Review youth financial education curricula
CFPB has developed a review tool to help you decide which financial education curriculum best suits the needs of your students and classrooms and help curriculum developers evaluate strengths and gaps in their materials.
As educators, you have a wide range of financial education curricula to choose. The CFPB curriculum review tool can help you select the ones that are most appropriate for your students. It provides evaluation criteria to help you determine if a curriculum is accurate, unbiased, well-designed, and effective in strengthening students’ financial knowledge, skills, and capabilities needed to achieve financial well-being.
The review tool can also help curriculum developers identify strengths and areas for further development as they create or revise their own curricula.
Preparing for a review
It’s helpful to do a few things before starting a review:
- Gather all curriculum materials (scope and sequence, lesson plans, etc.)

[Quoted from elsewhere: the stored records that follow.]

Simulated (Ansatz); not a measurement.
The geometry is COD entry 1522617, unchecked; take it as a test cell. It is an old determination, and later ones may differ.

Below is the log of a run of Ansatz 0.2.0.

- Collect studies and other evidence of the curriculum’s impact
- Assemble a review team
- Schedule two to three hours for the review
Conducting a review
When evaluating financial education curricula, consider the following:
- For each curriculum you review, save a version of this tool under a unique name
- Complete all four dimensions of the tool
- Along with your ratings, include notes and observation
- Review scores to make an informed choice
The curriculum review process
The review process includes four dimensions. For each dimension, you’ll find:
- Criteria that represent important features or content areas of the curriculum
- Indicators for each criteria that describe specific elements or characteristics of the curriculum
- Components consisting of statements or questions that help you determine if the curriculum meets each indicator
Content
How well does the curriculum cover knowledge and skills identified in national standards?
Utility
Do the materials and guidance provided support effective teaching?
Quality
Is the information presented clear, accurate, and objective, and can students and teachers easily access materials?
Efficacy
Is there evidence that the curriculum has a positive impact on financial knowledge, skills, or behaviors?
Research behind the curriculum review
The criteria for the curriculum review are based on relevant literature, careful consideration of best practices, and real-world feedback from educators and financial education experts.